Snowflake External Access: Trigger Matillion ETL Jobs

Data

Snowflake External Access: Trigger Matillion ETL Jobs

Recently, Snowflake released external access integrations into general availability. This allows Snowflake admins to create secure tunnels for Snowflake to communicate with the outside world, and can therefore communicate with external APIs to complete all manner of tasks. For example, external access could be used for any of the following, among many others:

This specific article focuses on how to communicate with a Matillion ETL API to trigger jobs; however, this series will include the other examples above, as well. With each new article, the entry above will be converted to a link.

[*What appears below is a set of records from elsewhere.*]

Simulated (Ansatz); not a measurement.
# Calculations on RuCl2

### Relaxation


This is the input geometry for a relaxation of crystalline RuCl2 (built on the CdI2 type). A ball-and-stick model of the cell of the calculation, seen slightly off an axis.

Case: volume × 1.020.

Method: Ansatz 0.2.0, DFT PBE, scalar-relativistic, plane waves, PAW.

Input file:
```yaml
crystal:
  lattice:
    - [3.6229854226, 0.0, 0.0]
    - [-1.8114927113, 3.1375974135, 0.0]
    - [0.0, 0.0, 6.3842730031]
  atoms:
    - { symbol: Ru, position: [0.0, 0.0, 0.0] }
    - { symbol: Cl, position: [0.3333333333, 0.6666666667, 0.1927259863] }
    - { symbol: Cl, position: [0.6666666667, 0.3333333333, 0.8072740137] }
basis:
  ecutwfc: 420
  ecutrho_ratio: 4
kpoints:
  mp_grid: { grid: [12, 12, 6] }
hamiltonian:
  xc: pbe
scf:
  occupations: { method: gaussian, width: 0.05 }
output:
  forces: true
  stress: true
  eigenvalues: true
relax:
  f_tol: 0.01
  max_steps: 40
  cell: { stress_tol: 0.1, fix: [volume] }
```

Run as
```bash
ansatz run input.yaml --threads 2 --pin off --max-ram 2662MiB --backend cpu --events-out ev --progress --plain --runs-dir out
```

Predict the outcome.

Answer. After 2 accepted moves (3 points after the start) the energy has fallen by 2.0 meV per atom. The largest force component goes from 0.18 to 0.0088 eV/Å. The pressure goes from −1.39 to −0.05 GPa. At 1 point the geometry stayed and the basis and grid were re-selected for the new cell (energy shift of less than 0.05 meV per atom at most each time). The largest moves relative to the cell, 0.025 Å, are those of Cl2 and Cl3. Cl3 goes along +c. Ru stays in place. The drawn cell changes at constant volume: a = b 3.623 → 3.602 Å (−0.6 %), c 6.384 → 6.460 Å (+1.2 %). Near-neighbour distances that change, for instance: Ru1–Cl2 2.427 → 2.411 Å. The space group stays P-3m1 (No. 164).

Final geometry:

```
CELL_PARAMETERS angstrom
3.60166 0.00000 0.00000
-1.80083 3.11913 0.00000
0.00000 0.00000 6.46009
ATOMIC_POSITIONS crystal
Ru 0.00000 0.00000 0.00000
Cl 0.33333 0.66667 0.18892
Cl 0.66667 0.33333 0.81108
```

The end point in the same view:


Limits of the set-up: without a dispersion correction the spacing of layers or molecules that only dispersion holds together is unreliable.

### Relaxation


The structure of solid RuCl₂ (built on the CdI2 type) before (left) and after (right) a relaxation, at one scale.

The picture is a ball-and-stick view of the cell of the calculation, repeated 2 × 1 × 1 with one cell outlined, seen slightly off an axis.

How Does External Access in Snowflake Work?

Before we dive into the specific example, let’s cover the architecture involved for external access in Snowflake. There are four main components:

  1. A network rule that controls where traffic is allowed to travel to
  2. An external access integration that allows Snowflake objects to leverage the network rule
  3. An optional security component to facilitate authentication. This usually leverages a Snowflake Secret object that can either securely store information such as a username and password or make use of a related Security Integration object that facilitates OAuth authentication with an API endpoint
  4. A Snowflake object such as a stored procedure or a user defined function (UDF) that leverages the external access integration

This is demonstrated in the following diagram:

How to Configure an Outbound Network Rule

In short, network rules are database objects that store information on a type of network traffic for Snowflake. This traffic can be one of two categories:

  • Ingress – Traffic from outside of Snowflake that is coming in to Snowflake
  • Egress – Traffic that is leaving Snowflake and travelling outside

This article specifically focuses on the egress category, and how we can leverage this to enable Snowflake to communicate with endpoints outside of Snowflake’s network. Note that in Snowflake’s terminology, the category (ingress/egress) is referred to as the “mode,” and this terminology will be used for the rest of this article.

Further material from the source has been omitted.